Java – HTML-Entity escaping to prevent XSS

escapinghtmljavaowaspxss

I have some user input. Within my code, I ensure that the following symbols are escaped:

& -> & 
< -> &lt; 
> -> &gt;

OWASP states that there are more chars to be escaped.

For attributes, I do another kind of escaping:

& -> &amp; 
" -> &quot;

This ensures that all attributes are enclosed by ". This makes me sure about my html-attributes, but not about HTML itself.

I wonder if my escaping is sufficient. I've read this post, but I'm still not sure about my concern.

(JavaScripts are escaped with the OWASP-Library)

Best Solution

I use the OWASP (ESAPI) library as well, to escape strings for different types of display, use :

String html = ESAPI.encoder().encodeForHTML("hello < how > are 'you'");
String html_attr = ESAPI.encoder().encodeForHTMLAttribute("hello < how > are 'you'");
String js = ESAPI.encoder().encodeForJavaScript("hello < how > are 'you'");

HTML (assume jsp)

<tag attr="<%= html_attr %>" onclick="alert('<%= js %>')"><%= html %></tag>

Update (2017)

As ESAPI Encoders are considered legacy, a better alternative has been created and is actively being maintained, I would strongly recommend using the OWASP Java Encoder instead.

If your project already uses ESAPI, an integration has been added that will allow you to use this library for encoding instead.

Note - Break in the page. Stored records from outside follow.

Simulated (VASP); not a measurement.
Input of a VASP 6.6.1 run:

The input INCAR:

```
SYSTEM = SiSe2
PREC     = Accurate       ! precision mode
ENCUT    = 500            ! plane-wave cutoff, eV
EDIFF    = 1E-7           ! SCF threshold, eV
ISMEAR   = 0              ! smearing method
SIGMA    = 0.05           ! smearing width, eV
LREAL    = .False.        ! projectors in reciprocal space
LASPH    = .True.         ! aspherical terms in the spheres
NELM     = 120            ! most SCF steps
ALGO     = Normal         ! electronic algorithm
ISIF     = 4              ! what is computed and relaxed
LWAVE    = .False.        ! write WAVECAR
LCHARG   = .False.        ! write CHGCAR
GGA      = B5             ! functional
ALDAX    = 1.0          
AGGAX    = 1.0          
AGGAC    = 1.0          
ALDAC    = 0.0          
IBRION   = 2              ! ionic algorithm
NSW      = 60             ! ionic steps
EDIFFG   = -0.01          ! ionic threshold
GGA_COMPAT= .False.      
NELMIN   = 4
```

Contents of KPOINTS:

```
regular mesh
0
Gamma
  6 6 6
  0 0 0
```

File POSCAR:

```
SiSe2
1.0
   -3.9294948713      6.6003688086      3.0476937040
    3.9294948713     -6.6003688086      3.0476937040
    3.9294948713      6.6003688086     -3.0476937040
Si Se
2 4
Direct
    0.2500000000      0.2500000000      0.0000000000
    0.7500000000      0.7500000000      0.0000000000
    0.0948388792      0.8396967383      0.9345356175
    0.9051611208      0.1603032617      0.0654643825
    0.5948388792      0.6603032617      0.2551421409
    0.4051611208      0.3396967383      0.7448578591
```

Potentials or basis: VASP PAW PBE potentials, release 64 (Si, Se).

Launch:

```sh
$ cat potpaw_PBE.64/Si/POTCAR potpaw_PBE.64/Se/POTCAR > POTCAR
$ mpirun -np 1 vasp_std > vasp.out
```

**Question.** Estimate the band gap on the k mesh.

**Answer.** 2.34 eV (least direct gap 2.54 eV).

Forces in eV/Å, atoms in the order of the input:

The usage is explained on their wiki page, but for the sake of completion, this is how you can use it to contextually encode your data:

// HTML Context
String html = Encoder.forHtml("u<ntrus>te'd'");

// HTML Attribute Context
String htmlAttr = Encoder.forHtmlAttribute("u<ntrus>te'd'");

// Javascript Attribute Context
String jsAttr = Encoder.forJavaScriptAttribute("u<ntrus>te'd'");

HTML (assume jsp)

<div data-attr="<%= htmlAttr %>" onclick="alert('<%= jsAttr %>')">
    <%= html %>
</div>

PS: more contexts exist and are supported by the library